Pagecord is now open source 🤓

The source code for Pagecord is now freely available under the MIT license. I retain copyright of the Pagecord brand, but the source code can be used by anyone, for anything, at any time. 

I built Pagecord to offer the simplest way of publishing writing online, with a great reading experience on any device, free of ads, trackers and clutter. It was never intended to be an all-singing, all-dancing, replacement for Wordpress or Ghost, or even Bear Blog – just a calm reading and writing experience for people with simple needs, backed by as little Ruby code as possible. I think it meets that goal today.

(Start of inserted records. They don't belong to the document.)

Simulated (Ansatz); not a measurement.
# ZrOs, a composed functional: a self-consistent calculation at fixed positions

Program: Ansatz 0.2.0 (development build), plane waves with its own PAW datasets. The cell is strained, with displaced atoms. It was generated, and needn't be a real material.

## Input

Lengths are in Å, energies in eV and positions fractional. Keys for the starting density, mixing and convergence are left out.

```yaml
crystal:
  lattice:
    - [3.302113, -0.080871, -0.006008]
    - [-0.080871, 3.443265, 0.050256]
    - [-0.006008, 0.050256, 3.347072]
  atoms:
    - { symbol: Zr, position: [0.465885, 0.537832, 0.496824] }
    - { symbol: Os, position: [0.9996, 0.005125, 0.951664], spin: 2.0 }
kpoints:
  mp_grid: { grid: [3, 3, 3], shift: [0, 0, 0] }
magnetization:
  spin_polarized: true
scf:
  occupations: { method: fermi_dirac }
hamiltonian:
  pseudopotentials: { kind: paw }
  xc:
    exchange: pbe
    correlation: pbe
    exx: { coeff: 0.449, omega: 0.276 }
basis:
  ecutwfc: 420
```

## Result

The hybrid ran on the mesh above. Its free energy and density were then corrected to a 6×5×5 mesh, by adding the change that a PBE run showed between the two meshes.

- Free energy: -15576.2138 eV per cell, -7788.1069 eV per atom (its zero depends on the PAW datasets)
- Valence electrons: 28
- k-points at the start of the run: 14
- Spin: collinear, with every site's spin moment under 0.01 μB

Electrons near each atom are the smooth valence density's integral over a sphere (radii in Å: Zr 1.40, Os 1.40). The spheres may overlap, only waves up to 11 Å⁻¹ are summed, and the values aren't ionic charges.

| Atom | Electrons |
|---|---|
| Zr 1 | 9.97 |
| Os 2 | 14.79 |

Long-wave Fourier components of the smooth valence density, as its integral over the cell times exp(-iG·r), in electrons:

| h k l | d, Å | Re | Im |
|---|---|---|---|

Since I removed the free tier, user numbers are low. Embarassingly so. I would like more people to use Pagecord (otherwise, why bother!), so perhaps giving the code back to the community will provide a level of trust in the product that encourages more people to try it, and ultimately stick with it. Time will tell. It may be that I bring back the free plan and enlist help to keep the spammers at bay, your thoughts on this would be welcomed.

There's no active roadmap for Pagecord so I'm not currently looking for active contributors, although bug fixes and code improvements are welcomed of course. In time  I will look for someone (ideally an active customer!) to share the load with, especially on the infrastructure side of things. One thing I do intend to do is add an export feature, because vendor lock-in is on my mind a lot. Perhaps the community has some bright ideas for how to make a Pagecord blog as portable as possible? 

In the meantime, please do take a look at the code (it's all built with Ruby on Rails) and definitely try out the app – I'd love to know what you think of it all, and where I might take it.